Stuart_Armstrong comments on Research Agenda v0.9: Synthesising a human’s preferences into a utility function

Stuart_Armstrong 22 Jul 2019 10:00 UTC
LW: 2 AF: 1
AF
That bit was on the value of approximating the ideal. Having a smart AI and an version of $U_{H}$ , even an approximate one, can lead to much better outcomes than the default—at least, that’s the argument of that section.

(PS: I edited that first sentence to remove the double “for example”).
- Rohin Shah 22 Jul 2019 17:11 UTC
  LW: 2 AF: 1
  AF Parent
  Oh, I see, so the argument is that conditional on the idealized synthesis algorithm being a good definition of human preferences, the AI can approximate the synthesis algorithm, and whatever utility function it comes up with and optimizes should not have any human-identifiable problems. That makes sense. Followup questions:
  - How do you tell the AI system to optimize for “what the idealized synthesis algorithm would do”?
  - How can we be confident that the idealized synthesis algorithm actually captures what we care about?

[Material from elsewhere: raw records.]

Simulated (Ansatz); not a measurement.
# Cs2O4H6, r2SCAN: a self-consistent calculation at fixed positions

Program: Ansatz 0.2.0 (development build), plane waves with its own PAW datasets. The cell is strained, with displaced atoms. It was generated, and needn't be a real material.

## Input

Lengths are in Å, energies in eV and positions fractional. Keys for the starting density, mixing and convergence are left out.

  - Stuart_Armstrong 25 Jul 2019 9:09 UTC
    LW: 4 AF: 2
    AF Parent
    
    How do you tell the AI system to optimize for “what the idealized synthesis algorithm would do”?
    
    Here’s a grounding (see 1.2), here’s a definition of what we want, here are valid ways of approximating it :-) Basically at that point, it’s kind of like approximating full Bayesian updating for an exceedingly complex system.
    
    How can we be confident that the idealized synthesis algorithm actually captures what we care about?
    
    Much of the rest of the research agenda is arguing that this is the case. See especially section 2.8.
    
    But for both these points, more research is still needed.